Dads Caps, who stole the Carter Handicap at Aqueduct, was compromised by a slow start in the True North and could shake out as the controlling speed with a better break.
Clearly Now posted a career-best effort winning the Bold Ruler with a 109 Beyer here last fall and has had several explainable defeats since then.
Eight foreigners invade for Derby, Oaks
They’ve come from far and wide for the $1.25 million Belmont Derby (race 7) and the $1 million Belmont Oaks (race 9) for 3-year-old males and fillies, respectively, on the inner turf at 1 1/4 miles and the first and third legs of a pick four with a $500,000 guaranteed pool.
The Oaks, a Win and You’re In race for the Breeders’ Cup Filly & Mare Turf, attracted the top three finishers from the Wonder Again Stakes here May 25; an unbeaten New York-bred; and a host of others who last ran in France (two), Ireland (two), England, California, and Canada.
Romansh heads competitive Suburban
There’s no longer a Handicap Triple Crown per se, but this edition of the Suburban (race 8), which has been lengthened back to its former distance of 1 1/4 miles, does bring together six horses that ran in either the Met Mile or the Brooklyn on June 7.
It’s a solid match-up in which Norumbega, Micromanage, and Ever Rider shorten up from 1 1/2 miles against Romansh, Vyjack, and Moreno, who stretch out from a flat mile.

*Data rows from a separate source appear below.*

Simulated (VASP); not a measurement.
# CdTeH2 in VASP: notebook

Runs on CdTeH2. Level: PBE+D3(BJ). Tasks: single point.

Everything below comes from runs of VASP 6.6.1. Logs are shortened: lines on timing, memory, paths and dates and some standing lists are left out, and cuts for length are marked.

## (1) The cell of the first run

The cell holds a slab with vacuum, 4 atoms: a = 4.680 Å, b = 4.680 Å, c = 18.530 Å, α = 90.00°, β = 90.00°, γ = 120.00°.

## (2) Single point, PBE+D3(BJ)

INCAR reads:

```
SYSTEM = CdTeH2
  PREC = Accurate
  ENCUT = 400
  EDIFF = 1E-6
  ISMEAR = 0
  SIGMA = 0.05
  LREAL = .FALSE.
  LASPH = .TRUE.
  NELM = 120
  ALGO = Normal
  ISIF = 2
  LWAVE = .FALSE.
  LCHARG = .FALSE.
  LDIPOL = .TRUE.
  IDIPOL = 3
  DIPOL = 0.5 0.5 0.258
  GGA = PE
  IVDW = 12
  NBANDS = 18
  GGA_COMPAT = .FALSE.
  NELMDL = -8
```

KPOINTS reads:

It would seem like Romansh’s “A” race gets it, and he is favorably weighted, getting five pounds from the four-time graded stakes winner Last Gunfighter.
Horse to watch
GIRLABOUTOWN
Trainer: Mike Hushion
Last race: July 4, 2nd
Finish: 2nd by 1 1/4
Beyer: 73
Although she was unable to fend off her more experienced entry-mate, this homebred filly by A.P. Indy showed good speed in a promising debut at six furlongs, and she is bred to handle more distance.